It’s more like the Zipper. The Zipper is the most pointless, confusing, terrifying ride on the Midway, and one of the oldest. The Tilt-o-Whirl is the only one that gives you a measure of control; the Scrambler or its variants is just something that goes around in certain patterns. The Zipper is random.

Most models of the Zipper follow a similar basic format: A long, rotating, oval boom with a cable around its edge that pulls 12 cars around the ride.

Depending on how many people are in your car, and what they weigh, and how much you move around, and whether the gods in a generous or mocking mood, you will be throw around without any way to stop the chaotic, spastic revolutions. Money flies out of your pockets, glasses come off, gorges bolt. It goes on and on until it stops. So that’s what this all is like. The fargin’ Zipper.

Working at home this week because I have the week off, odd as that sounds. I have three pieces due. Two are optional, but I hate to not be in the paper. People seem to like the column and it’s no great struggle to produce it, so I’ll take my “time off” to be understood as “don’t have to go to the office.” This was unwise today, since it led to brooding and lassitude. Tomorrow I will go Christmas shopping, because I have to get some frickin’ jingle in my heart or this entire month will seem like an endless loop of running into Munch’s “Scream” guy with my car and dragging him for half a block.

Every year is different, of course; you forget the years where it all felt rote until it didn’t. You assemble all the good memories into a compressed file where all the basics are represented at their best. I’ll probably convert Sunday’s Christmas concert into a good memory, even though it was somewhat fraught. Perhaps that’s good: extracting from the experience what I didn’t actually feel on top, but yearned to feel. Daughter is in choir, but heck, so are SIX HUNDRED other people; the concert had the usual marvelous accompaniment and extraordinary adult choir. (This is not a flashy megachurch, BTW, just a very large Lutheran establishment.) Every performance was exceptional. I couldn’t see any of it, since we were seated behind a thick pillar. The lights were wonky - something had gone amiss earlier, with streetlights and stoplights out, and the lights flickered and shut off and sprang to life again. When everything in the church went dead dark, you could tell people thought the power had gone out.

But that was part of the show. The young folk, berobed, filed down the aisles with candles. Because of fire regulations or just caution, they were battery-powered, and the kids pretended to light them by touching them together while they flicked the switch. Then: “Silent Night.” It’s a song that scales well - for humble voices and piano, it’s simple and sweet. For a massed chorus with an organ laying on the bass, it can make a stone feel light with awe. Of course, “Hark the Herald” on the way out, a song that always makes me think: now it’s Swedish meatballs and presents. Hurrah!

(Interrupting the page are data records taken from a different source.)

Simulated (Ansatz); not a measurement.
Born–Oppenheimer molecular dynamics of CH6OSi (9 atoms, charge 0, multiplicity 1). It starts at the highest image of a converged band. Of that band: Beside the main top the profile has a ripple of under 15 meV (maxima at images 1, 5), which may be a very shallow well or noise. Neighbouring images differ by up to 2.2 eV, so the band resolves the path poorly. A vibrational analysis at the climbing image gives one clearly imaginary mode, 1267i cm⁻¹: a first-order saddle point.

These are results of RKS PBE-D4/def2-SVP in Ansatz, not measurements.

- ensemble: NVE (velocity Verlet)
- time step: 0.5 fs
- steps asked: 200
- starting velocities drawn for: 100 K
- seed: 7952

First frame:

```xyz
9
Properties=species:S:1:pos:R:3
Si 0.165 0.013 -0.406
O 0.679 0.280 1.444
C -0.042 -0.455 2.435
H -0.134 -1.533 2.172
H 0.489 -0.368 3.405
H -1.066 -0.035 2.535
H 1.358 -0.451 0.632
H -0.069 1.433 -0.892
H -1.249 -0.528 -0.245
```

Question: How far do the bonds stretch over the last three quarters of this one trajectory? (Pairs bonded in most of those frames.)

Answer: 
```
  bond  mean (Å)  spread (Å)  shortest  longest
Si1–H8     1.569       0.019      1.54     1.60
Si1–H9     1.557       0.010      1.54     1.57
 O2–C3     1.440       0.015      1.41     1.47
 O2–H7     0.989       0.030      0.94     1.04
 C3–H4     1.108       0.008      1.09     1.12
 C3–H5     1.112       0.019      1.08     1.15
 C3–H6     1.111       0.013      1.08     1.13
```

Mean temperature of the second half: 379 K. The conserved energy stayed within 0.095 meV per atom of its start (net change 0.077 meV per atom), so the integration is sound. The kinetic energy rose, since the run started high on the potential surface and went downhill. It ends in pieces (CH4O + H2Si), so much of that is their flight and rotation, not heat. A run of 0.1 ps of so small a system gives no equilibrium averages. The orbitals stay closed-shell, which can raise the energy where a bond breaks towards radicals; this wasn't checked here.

I do know this: trying as it all has been, daughter and I will watch “Arthur Christmas” on Christmas Eve, and when everyone has gone to bed I will watch the old British “Christmas Carol” or the Patrick Stewart version, which I’m not completely crazy about but have come to regard as a private tradition, everyone else in the family being less inclined to wallow in the Dickens.

Then the morning, and the wonderful glorious feeling you get when you wake and realize YOU DON’T HAVE TO ASSEMBLE A PINK BARBIE PALACE.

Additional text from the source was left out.